Bahrain-Israel Deal Could Bring Arabs and Israelis in Anti-Iran Coalition

An event of great importance for the geopolitics of the Middle East took place this week: Bahrain and Israel signed an agreement on military cooperation in defense and security. In the midst of the growing tensions that hurt the Middle East, the strategic significance of this type of measure is immense, revealing that this small Arab kingdom is not only willing to remain in peace with Israel as other Arab countries had already done, but also to strategically cooperate with the Zionist government against its eventual enemies in possible conflicts.

During a visit by Israeli Defense Minister Benny Gantz to Bahrain this week, a military cooperation agreement was signed between the two countries, strengthening bilateral relations that had previously been normalized in 2020, when, mediated by the US, Bahrain and the United Arab Emirates signed peace accords with Israel. With the measure, Bahrain became the first Arab country to maintain security and defense cooperation ties with Tel Aviv, conducting to a new era of international relations in the Middle East.

In Gantz’s own words:

“It will allow for the deepening of cooperation and will strengthen the security of the two countries (…) The MOU [memorandum of understanding] framework will support any future cooperation in the areas of intelligence, mil-to-mil [military to military], industrial collaboration and more (…) Only one year following the signing of the [Abraham] Accords, we have achieved an important defense agreement which will contribute to the security of both countries and the stability of the region (…) Against a backdrop of increasing maritime and aerial threats, our ironclad cooperation is more important than ever”.

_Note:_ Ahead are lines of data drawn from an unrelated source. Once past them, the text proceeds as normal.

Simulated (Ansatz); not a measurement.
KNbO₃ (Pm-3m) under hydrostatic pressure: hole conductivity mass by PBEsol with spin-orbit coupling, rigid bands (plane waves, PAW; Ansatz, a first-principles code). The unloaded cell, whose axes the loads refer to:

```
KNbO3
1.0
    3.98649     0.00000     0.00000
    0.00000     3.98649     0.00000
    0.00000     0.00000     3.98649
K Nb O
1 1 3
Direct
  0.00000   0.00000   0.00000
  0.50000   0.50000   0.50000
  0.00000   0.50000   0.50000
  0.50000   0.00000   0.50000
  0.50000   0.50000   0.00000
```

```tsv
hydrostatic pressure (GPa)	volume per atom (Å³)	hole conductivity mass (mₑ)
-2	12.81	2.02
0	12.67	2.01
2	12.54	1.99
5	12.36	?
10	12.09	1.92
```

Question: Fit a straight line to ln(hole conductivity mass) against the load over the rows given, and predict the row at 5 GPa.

As reported by local media, Gantz’s visit was accompanied by great honors, with the Israeli prime minister having the opportunity to talk face-to-face with King Hamad bin Isa al-Khalifa at the royal palace – an opportunity given to only a few foreign officials. In addition, Gantz also visited the US Navy Fifth Fleet’s headquarters in Bahrain, which reveals a possible American mediation in the approach.

In fact, many factors may be influencing this process of military cooperation. The current moment is extremely tense in the Middle East, considering the failure to form a new nuclear agreement between the US and Iran. Tel Aviv and Washington accuse Tehran of not cooperating with global nuclear security and, as a result, justify their investments in new military measures allegedly intended to “prevent the Iranian danger”. Considering that Iran which has strong ties with Turkey is a common enemy for Americans, Israelis and most Arab nations, the conditions are appropriate for the formation of this new coalition.

There is also the Yemeni factor, in which Iran and the Arab coalition fight each other in a proxy war. Contrary to what was expected a few months ago, the war has not come to an end: the rapprochement between Iran and Saudi Arabia remains slow and Biden has not been able to carry out his plans to boycott Riyadh. As the conflict intensifies, tensions between Arabs and Iranians escalate significantly and this situation forces the Arab nations to look for ways to strengthen themselves – forming as many military alliances as possible.

Now, the first steps of the new alliance are already being traced. Israel will participate next week in a US-led naval exercise with the participation of more than sixty countries, including Bahrain. UAE and Saudi Arabia will also join the drills. It is expected that this type of event will become more and more frequent in the coming months, bringing together an increasing number of Arab nations in the name of a common project of defense against the “Iranian threat” – invented by the fallacious US narrative about Tehran’s nuclear program.

It is difficult to know whether the other Arab countries will also join Israel in a military alliance. It was expected that Bahrain would be the first country to take this kind of attitude, as it is an Arab kingdom with an advanced process of westernization and distancing from the Arab world. But nations like Saudi Arabia, for example, are less likely to take this measure, because, despite rivalries with Iran, they are still very committed to the Palestinian cause and are not willing to give it up. From a realistic perspective, it is most likely that the military approach to Israel will develop as a natural consequence of the “Abraham Accords”, as the peace treaties signed by Bahrain, UAE, Morocco and Sudan with Israel became known.

There are two possible paths for Arab countries that maintain peace with Israel: to use diplomatic cordiality to gain advantages in negotiations and try to favor the Arab world through dialogue, or approach Israel militarily and abandon the historic interests of Arab nations. Egypt, the first Arab country to maintain peace with Israel, appears to be following the first path, considering its positive influence in preventing Israeli incursions into Palestine. On the other hand, the second wave of Arab nations to maintain peace with Tel Aviv, those that signed the “Abraham Accords” in 2020, seems to be taking the second path.